EIP-2315 "Simple Subroutines for the EVM" - Analysis

chfast · April 29, 2020, 11:04am

by Pawel Bylica @chfast, Andrei Maiboroda @gumb0, and Alex Beregszaszi @axic.

This is a short analysis of certain properties of EIP-2315: Simple Subroutines for the EVM (version as of 2020-04-16).

We have focused on both usability from compilers point of view and the effect on EVM implementations.

First we discuss two problems, followed by two relevant remarks, which could benefit from the solutions to the problems.

Fallthrough to next subroutine

Problem

During instruction-by-instruction execution when BEGINSUB is encountered the execution continues (BEGINSUB works as no-op). I.e. execution falls through from one subroutine to the next one.

PUSH 0
CALLDATALOAD
PUSH 32
CALLDATALOAD
JUMPSUB $sub1
PUSH 0
SSTORE

BEGINSUB $sub1
ADD

BEGINSUB $sub2
PUSH 1
ADD
RETURNSUB

This feature is not very useful for code generators (Solidity, EVM LLVM) therefore it will not be used. But an EVM implementation has to support it. And this behavior requires additional testing.

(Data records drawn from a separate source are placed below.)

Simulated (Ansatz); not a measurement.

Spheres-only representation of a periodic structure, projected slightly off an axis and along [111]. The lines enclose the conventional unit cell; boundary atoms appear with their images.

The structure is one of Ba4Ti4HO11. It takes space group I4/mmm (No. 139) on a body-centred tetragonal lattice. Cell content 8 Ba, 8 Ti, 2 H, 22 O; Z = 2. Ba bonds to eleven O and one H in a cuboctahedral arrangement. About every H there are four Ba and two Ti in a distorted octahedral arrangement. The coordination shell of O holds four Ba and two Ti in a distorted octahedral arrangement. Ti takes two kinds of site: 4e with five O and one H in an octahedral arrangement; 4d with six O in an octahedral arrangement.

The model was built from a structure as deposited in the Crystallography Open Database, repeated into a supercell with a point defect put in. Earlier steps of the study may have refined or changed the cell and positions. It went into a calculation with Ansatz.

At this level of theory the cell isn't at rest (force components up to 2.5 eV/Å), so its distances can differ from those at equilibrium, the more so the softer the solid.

This is especially problematic when translating EVM to more structured representation (e.g. LLVM IR). Here we will represent the above example with C-like pseudo-code (as a substitute for LLVM IR functions):

void entry(char* calldata)
{
    int depth = 0;
    
    Stack stack;
    stack.push(uint256(calldata[0]));
    stack.push(uint256(calldata[32]));
    
    // Call the subroutine with bumped depth.
    sub1(&stack, depth + 1);
    
    sstore(0, stack.pop());
}

void sub1(Stack* stack, int depth)
{
    if (depth == 1023)
        abort();

    uint256 a = stack.pop();
    uint256 b = stack.pop();
    uint256 result = a + b;
    stack.push(result);
    
    // Because the sub1 does not end with RETURNSUB 
    // or any other terminating instruction
    // the next subroutine must be called at the end
    // to emulate subroutine fallthrough behavior.
    // Depth is not bumped though because this is not `JUMPSUB`.
    // Therefore, we can run out of system call stack space.
    sub2(stack, depth);
}

void sub2(Stack* stack, int depth)
{
    if (depth == 1023)
        abort();
        
    uint256 a = stack.pop();
    uint256 result = a + 1;
    stack.push(result);
}

Solution

Change the specification in a way that BEGINSUB can only be reached via JUMPSUB. Specifically:

Execution of BEGINSUB causes exception (OOG: all gas consumed) and terminates execution. This way BEGINSUB behaves like INVALID (aka 0xfe) and it should never be executed in a well-formed EVM program.
JUMPSUB sets the pc to location + 1 (As opposed to location in the current spec).
In the edge case when BEGINSUB is the last instruction in code and this subroutine is jumped-to, the implementations should execute STOP. This is consistent with the other similar case of returning from a subroutine jumped-to from the JUMPSUB being the last instruction in code.

JUMPs across subroutines

Problem

The EIP intentionally does not modify the semantics of JUMP/JUMPIs. They are still only restricted to targeting JUMPDESTs. It is allowed to jump from any point in one subroutine to any JUMPDEST-marked point in another subroutine.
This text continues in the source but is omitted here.